Thursday, March 16, 2017

Housing … Unemployment Claims … Philadelphia Fed … Job Openings (JOLTS) … Bond Market Worries … Stock Market Analysis … Trading ETFs and ETF Ranking

HOUSING (Reuters)
“U.S. homebuilding jumped in February as unseasonably warm weather boosted the construction of single-family houses to near a 9-1/2-year high, suggesting the economy remained on solid ground despite an apparent slowdown in the first quarter.” Story at…
“Fewer Americans applied for unemployment benefits last week, a further indication of the health of the labor market. The numbers: Applications for jobless benefits slipped by 2,000 to 241,000…” Story at…
“The Federal Reserve Bank of Philadelphia’s monthly index on regional manufacturers fell to 32.8 in March from 43.3 in February, which was the highest reading in 33 years, according to data released Thursday.” Story at…
“Monthly jobs openings — a gauge of the U.S. economy that's closely watched by Fed chair Janet Yellen — were little changed in January, the Bureau of Labor Statistics said on Thursday. Monthly job openings were at 5.6 million on the last business day in January…” Story at…
…monetary policy in both Europe and Japan is causing international investors to buy U.S. Treasurys, he [Bill Gross, Bond Guru] explained…"Once [ECB President Mario] Draghi begins to taper, that probably won't happen for a few months, but once he begins to taper and reduce that $80 billion a month, once that zero to 10 basis point cap is eliminated in Japan, then hell could break loose in terms of the bond market on a global basis," he told "Power Lunch." Story at…

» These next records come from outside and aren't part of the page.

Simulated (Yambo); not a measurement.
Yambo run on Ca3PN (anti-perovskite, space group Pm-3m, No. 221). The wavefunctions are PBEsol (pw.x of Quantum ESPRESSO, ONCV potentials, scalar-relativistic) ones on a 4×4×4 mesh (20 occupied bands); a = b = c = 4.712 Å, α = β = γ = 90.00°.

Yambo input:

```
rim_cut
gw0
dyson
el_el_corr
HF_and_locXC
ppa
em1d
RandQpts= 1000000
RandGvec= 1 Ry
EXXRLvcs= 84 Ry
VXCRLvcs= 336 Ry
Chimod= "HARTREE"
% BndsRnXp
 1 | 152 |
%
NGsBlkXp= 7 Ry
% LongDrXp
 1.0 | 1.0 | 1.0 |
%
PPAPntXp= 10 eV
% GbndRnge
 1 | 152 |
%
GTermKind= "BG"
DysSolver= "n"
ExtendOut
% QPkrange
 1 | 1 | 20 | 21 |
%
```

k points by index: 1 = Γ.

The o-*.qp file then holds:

-Thursday the S&P 500 was down about 0.2% to  2381.
-VIX fell about 4% to 11.21.
-The yield on the 10-year Treasury rose to 2.539%. (Investors sold bonds and bought the small stocks.)
Curious day…Market internals improved, but the S&P 500 dropped.  On the NYSE, advancers outpaced decliners as did advancing volume.  New highs were way ahead of new-lows – what pullback? It didn’t look like one today.  Another odd sign is the unusually large unchanged volume.  This seems to show some confusion by investors and some believe that it is indicative of a top. (I was never able to confirm that view though.) Even if it does, we have certainly seen enough false top-signals recently.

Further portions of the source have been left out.